Prime rents in London buildings over 30 storeys stood at US$110 per square feet over the first half of the year, nearly double the US$58 per square feet and US$54 per square feet rent for buildings in Paris and Frankfurt respectively, according to the report by property group Knight Frank.
London's future as Europe's premier financial hub has been threatened by Brexit as many companies have said they may move some jobs out of the British capital if the country loses its access to Europe's single market and are already drawing up plans.
However so far the amount of office space take-up, including across the City of London and Canary Wharf financial districts, has been steady over the past year, prompting overseas groups to buy the British capital's best-known skyscrapers including the "Cheesegrater" and "Walkie Talkie".
"That London still commands the highest skyscraper office rents in Europe, despite the Brexit uncertainty, is a statement of its resilience and popularity as a business location," Knight Frank Chief Economist James Roberts said.
"Firms are willing to pay more to be in London skyscrapers than those in Frankfurt because they view the UK capital as a more important international hub," he added.

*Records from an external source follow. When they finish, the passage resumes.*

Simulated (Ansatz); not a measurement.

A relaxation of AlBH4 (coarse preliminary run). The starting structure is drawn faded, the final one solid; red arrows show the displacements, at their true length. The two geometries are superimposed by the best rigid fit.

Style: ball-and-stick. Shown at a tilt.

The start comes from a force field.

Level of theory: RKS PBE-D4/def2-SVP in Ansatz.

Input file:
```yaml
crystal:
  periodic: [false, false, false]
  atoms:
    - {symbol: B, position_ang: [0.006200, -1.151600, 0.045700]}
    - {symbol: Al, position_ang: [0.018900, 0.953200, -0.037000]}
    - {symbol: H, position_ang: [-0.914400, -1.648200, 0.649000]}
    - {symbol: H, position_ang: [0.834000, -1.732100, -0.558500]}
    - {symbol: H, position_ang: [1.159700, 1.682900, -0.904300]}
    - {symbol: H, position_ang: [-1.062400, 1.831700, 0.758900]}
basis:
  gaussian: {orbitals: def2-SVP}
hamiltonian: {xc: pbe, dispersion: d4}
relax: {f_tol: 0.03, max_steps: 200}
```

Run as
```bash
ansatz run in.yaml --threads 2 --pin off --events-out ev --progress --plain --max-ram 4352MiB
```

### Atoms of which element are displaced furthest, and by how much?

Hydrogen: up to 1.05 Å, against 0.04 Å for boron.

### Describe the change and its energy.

A Reuters survey has shown that around 10,000 finance jobs will be shifted out of Britain or created overseas in the next few years if the country leaves the single EU market, with Frankfurt by far the most popular destination for new roles and Paris in second spot.
Knight Frank's report showed that rental growth for Frankfurt and Paris skyscraper offices was flat in the six months period, indicating that office values in financial cities expected to benefit from Brexit had seen a limited boost so far.
Growth in London rents, which are the fifth highest in the world behind cities such as Hong Kong and New York, was also flat over the period.